Saros Boss Guide — Attack Patterns, Weaknesses, and Kill Strategies for All 5 Bosses
Saros has five major bosses and they're all completely different fights. Not just visually. The mechanics shift so dramatically between each one that whatever worked on the last boss probably won't work on the next. I've died to every single one of these multiple times before figuring them out. Honestly some of those deaths were just me being stubborn about my loadout.
Warden of Ash — Biome One
The Warden is a tutorial boss wearing a real boss's health bar. It teaches you parrying. That's its entire purpose. If you can parry consistently you'll kill it in under three minutes.
Attack patterns. Phase one it fires sweeping horizontal laser beams. The beam sweeps left to right, pauses, then right to left. The parry window is when the beam emitter flashes white about half a second before firing. Each successful parry reflects the beam back and stuns the boss.
Phase two summons three corrupted colonists from the sides. They're normal enemies but they distract you from the boss. The Warden keeps firing lasers while adds are up. Kill the adds quickly. The sidearm is actually better here than your primary because it one-shots the colonists with headshots.

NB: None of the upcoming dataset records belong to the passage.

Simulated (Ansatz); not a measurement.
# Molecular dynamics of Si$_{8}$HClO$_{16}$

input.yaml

Phase three adds homing orbs on top of the lasers. The orbs track for about four seconds then explode. Don't try to parry the orbs. You can't. Dodge them and focus on parrying the lasers.
Weapon I recommend. The scatter-type weapons work poorly here because the boss's weak point is its chest core which is a small target. Take a precision weapon. Even the basic pistol is fine if you've upgraded its damage once.
Conservator — Biome Two
Completely different fight from the Warden. The Conservator doesn't fire projectiles you can parry. Instead it uses ground slams, vine attacks, and area denial.
Ground slam. The boss raises both arms and smashes the ground. A shockwave radiates outward. You jump over it. Timing is lenient. Just don't be mid-dodge when the slam hits because you can't jump out of a dodge.
Vine projectiles. The Conservator fires three seeking vines that travel along the ground toward you. Shoot them before they reach you. Any weapon works. Each vine takes about three shots from a basic weapon.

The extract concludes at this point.